We were supposed to participate in a lake & trail clean up on Saturday but it was cancelled because the lake is 147% full and the trails are flooded.
We went to the yearly symposium for a local non-profit that works for justice and unity among the black community in Austin. The exec. dir. implored all in attendance to use whatever privilege we had to help others who were being oppressed. He stood at the pulpit in a neighborhood church and said the churches needed to start speaking the truth as well. He then identified himself as cis/male and said because of this he needed to help the brothers ‘not like him.’
We were approached after the event by someone interested in creating a stronger DIY community in Austin. They said they were striving to be independent of the identity politics that weighed down the current efforts. They identified themselves as multi-racial and open to supporting all types of artists purely for their art, not their identities. A text between mutual friends we had with them later revealed incorrect pronouns were used to identify them.
I read a small article in our Community Impact newspaper about how Convict Hill got its name. Convicts worked on construction projects in that neighborhood. They were approved to build the capitol dome in order to ‘cut costs.’ I showed the picture accompanying the article of several convicts to my partner, who remarked they all looked like him.
The weather was so nice on Sunday I read outside twice and we both walked around the backyard, which we haven’t really done since we moved in.

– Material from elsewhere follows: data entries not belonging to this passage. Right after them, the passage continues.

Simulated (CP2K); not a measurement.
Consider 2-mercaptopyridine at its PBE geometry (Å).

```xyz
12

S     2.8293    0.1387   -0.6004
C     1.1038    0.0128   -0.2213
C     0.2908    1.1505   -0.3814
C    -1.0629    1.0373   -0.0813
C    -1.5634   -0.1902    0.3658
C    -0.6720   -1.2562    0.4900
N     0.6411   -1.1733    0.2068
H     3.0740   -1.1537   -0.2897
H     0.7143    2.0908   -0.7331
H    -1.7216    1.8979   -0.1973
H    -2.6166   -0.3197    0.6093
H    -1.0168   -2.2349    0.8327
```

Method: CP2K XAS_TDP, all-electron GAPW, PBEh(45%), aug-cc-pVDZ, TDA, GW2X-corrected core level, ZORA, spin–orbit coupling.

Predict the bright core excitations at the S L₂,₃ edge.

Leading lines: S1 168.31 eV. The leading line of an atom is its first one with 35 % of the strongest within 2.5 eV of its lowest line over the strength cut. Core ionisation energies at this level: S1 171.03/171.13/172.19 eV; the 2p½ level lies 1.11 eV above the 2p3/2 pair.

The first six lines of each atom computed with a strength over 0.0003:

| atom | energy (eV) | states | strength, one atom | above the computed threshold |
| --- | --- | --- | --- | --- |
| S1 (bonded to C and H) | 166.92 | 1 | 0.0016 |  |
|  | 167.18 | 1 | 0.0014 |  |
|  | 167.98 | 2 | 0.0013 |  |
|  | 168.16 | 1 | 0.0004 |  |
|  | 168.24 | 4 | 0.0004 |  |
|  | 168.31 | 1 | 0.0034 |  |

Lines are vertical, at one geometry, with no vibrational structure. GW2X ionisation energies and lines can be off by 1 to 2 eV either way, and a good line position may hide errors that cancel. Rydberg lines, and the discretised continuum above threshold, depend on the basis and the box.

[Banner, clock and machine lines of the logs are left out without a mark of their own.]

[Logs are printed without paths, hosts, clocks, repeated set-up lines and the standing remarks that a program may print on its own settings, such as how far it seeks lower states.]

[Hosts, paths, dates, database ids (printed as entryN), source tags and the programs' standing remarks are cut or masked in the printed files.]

It was raining again today. When I got up, I saw an early alert telling me to boil all my water before using it and conserve it as much as possible due to the rapidly depleting reservoir of clean water. In between boiling and pouring, I read the articles describing this administration’s attempts to narrowly define gender. It was the first day of early voting and lines in some places around town were 2 hours long. My friends gleefully posted photos of Beto stickers lining the parking lots, a signal that meant virtually nothing.